What a terrible idea: The College Board is adding a new “adversity score” to go along with every SAT result.
The info will supposedly help schools consider the social and economic background of their applicants by blending 15 factors about the income levels and so on of test-takers’ homes, neighborhoods and schools. Does anyone think hardship or privilege is that easy to measure in any meaningful way?
As a further slap, kids don’t get to see their scores; only colleges’ admissions officers do. Get ready for the lawsuits, and all manner of efforts to game the system.
To justify the innovation, College Board CEO David Coleman notes that the SAT “is a valid measure of your achievement: what have you learned in reading and math, how ready you are for college.” But “it doesn’t measure what you’ve overcome — the situation that you achieved it in.”
No, it doesn’t — but neither does the new score. At best, it offers a rough approximation, in the process making all manner of assumptions about the importance of high school quality vs. parents’ income vs. the local crime level.
We’re all for schools taking applicants’ backgrounds into account — most of them already do, and (we hope) on a more careful case-by-case basis. It’ll actually be a blow to real fairness if they all start tracking the same dubious formula, as they inevitably will once college-ranking lists start reporting on it.

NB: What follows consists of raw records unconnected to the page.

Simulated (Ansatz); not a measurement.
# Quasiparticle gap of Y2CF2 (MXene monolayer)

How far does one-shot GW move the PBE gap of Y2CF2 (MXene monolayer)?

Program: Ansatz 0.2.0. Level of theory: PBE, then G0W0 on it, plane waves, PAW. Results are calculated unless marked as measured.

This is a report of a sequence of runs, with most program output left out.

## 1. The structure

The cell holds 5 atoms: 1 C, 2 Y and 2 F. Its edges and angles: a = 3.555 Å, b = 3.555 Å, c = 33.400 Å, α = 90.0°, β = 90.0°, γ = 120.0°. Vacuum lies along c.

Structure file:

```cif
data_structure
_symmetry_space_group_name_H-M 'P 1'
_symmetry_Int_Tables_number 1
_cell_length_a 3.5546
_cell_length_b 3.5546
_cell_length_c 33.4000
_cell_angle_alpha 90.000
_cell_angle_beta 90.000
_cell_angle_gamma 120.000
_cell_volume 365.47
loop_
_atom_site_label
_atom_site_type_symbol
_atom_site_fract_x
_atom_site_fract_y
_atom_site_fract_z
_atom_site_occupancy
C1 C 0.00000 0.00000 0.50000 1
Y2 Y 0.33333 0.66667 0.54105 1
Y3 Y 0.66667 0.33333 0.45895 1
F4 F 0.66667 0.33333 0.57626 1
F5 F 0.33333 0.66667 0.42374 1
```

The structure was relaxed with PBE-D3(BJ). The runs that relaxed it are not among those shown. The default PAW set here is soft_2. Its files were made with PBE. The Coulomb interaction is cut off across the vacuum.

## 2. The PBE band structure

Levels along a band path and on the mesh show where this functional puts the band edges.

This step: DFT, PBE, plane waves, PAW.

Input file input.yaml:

SAT scores have a clear, if limited, use: They indicate how ready the test-taker is to do college-level work. The “adversity score” is simply a College Board effort to signal its own social conscience while marketing a new product.
The board would be far better off working to close the gaping holes in its system exposed in the recent college admissions scandals: Not just the way wealthy parents paid to fake their children’s SAT scores, but the way many more fake a student “disability” to win the kid more test-taking time.
Instead of posturing about adversity, keep your central product from becoming a complete joke.